It opens strong with "I Am Dust", which features a huge, invocational chanting chorus, but things get ridiculous fast with the scary whisper talking of "Here In The Black". This song actually contains the lyrics "so it waits like...a demon assassin of God."
Oy.
Some other "Oy" moments include "Who Are You", which, although it only clocks in at 3:45, became annoying and skippable after about a minute and "Love Hurt Bleed"*, which sound like something Gravity Kills, Stabbing Westward and Marilyn Manson pooped on, a track that might pop up in a 90's, WB tween drama made-for-TV movie club scene to show that the cute, blonde protagonist is NOT in Kansas anymore!!!!
Ugh.
But, aside from those skid marks, most everything else on the album is good, and some of it is very good.
"The Calling" sounds like a Gary Numan Bond theme (very interesting), the title track feels vaguely reminiscent of something from Peter Murphy's "Dust", and the programming and textures on "A Shadow Falls On Me" are fantastic.
I also really enjoyed the softness and sincerity of "Lost" (which feels a bit like "For The Rest Of My Life" from Dead Sun) and "My Last Day"; when those walls of noise are finally broken down, you can really appreciate the depth and detail that Numan's been putting into his work for the past decade or so.
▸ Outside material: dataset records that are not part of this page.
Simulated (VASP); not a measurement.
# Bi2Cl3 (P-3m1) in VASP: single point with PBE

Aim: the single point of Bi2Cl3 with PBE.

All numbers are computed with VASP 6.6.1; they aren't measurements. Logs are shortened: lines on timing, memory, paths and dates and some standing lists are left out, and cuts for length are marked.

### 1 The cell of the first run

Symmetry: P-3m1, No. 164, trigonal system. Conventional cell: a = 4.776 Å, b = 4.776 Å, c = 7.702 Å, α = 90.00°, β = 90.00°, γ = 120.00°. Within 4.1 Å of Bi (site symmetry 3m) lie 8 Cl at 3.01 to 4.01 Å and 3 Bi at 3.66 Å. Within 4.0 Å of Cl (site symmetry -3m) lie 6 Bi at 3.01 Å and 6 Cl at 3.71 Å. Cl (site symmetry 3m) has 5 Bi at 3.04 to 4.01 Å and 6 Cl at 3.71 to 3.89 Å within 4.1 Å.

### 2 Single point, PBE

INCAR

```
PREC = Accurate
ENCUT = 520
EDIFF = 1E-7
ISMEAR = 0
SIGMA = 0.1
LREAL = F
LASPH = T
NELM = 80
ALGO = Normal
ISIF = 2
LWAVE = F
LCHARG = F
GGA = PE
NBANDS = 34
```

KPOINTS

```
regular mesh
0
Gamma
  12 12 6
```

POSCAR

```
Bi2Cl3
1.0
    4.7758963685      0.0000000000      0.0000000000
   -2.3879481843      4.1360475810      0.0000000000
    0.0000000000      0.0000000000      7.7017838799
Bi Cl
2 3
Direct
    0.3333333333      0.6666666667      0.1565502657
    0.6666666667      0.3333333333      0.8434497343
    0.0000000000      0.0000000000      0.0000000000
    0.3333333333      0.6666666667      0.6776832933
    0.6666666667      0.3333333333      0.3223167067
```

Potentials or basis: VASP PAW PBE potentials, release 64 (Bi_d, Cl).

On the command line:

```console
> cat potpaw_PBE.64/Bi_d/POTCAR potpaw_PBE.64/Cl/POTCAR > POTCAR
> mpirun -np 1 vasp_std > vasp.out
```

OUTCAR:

Splinter holds together very well and is a really solid work with great sonic atmosphere, but it still vacillates between sounding like more interesting Depeche Mode and less interesting Nine Inch Nails for me.
And, while I hate to keep saying this about Numan's more recent albums, I wonder what having Reznor's input would do for him and his music, and I'd love to see the two of them work on something, be it a Numan record, a NIN record or something that is just the two of them.
Bottom line: if you liked Jagged and loved Dead Sun Rising, you're going to dig this.

Along with Splinter, two new tracks from the upcoming Alessandro Cortini album, Forse 2, have been released and it sounds like more of the same.
Which works just fine for me.
Here are "Canta" and "Luna" (fourth track in) from Forse 2, coming in November.

And there you have it.
Might have something to say about that TMBG show next month and another bloated trip down my NIN memory lane...

Until then.





* Which may be the silliest, gothiest, angstiest song title FUCKING EVER.